# Task for comparing PCT and reinforcement theory

[From Bill Powers (950624.0620 MDT)]

Bruce Abbott and Rick Marken --

It occurs to me that we've been missing our best bet for a task to
compare PCT and reinforcement theory: a simple compensatory tracking
task. Let's set up a somewhat novel version in which cursor position is
set by

C := C + k*(H + D)

We know that with a nice slow disturbance, the subject will be able to
keep the cursor very close to, although not exactly on, a stationary
target. The errors, however, will show a very low correlation with the
handle movements. We can use a running average of error-squared, shown
as 100 minus the average error, as the "reinforcer." The cursor position
relative to the target, presumably, would be the discriminative
stimulus.

We know what the general PCT prediction is: handle position equal and
opposite to disturbance, cursor remains near target. The reinforcement
explanation would have to be something like probability of rightward
handle movement given cursor left or probability of leftward handle
movement given cursor right increases when the score moves toward 100,
decreases when it moves away from 100. Bruce can work out the details.

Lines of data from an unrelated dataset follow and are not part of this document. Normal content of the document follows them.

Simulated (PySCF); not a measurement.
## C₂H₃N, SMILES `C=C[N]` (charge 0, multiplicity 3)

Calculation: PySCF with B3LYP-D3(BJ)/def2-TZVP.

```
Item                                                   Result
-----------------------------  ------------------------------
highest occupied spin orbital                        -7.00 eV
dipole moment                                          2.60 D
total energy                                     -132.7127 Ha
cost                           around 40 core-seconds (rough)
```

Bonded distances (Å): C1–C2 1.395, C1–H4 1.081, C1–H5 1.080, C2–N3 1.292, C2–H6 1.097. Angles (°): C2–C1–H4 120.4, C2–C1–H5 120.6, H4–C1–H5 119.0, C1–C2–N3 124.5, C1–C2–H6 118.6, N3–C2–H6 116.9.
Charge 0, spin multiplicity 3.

What will make the difference is that with an easy disturbance the
person will be controlling with an error near the noise level. The PCT
model will predict control whether the reinforcer is present or not --
or even if it varies randomly (lying about the actual error). An actual
working model using reinforcement theory will control very poorly
because of the low correlations, even with a truthful reinforcer, while
the PCT model will control as well as the subject does. I think.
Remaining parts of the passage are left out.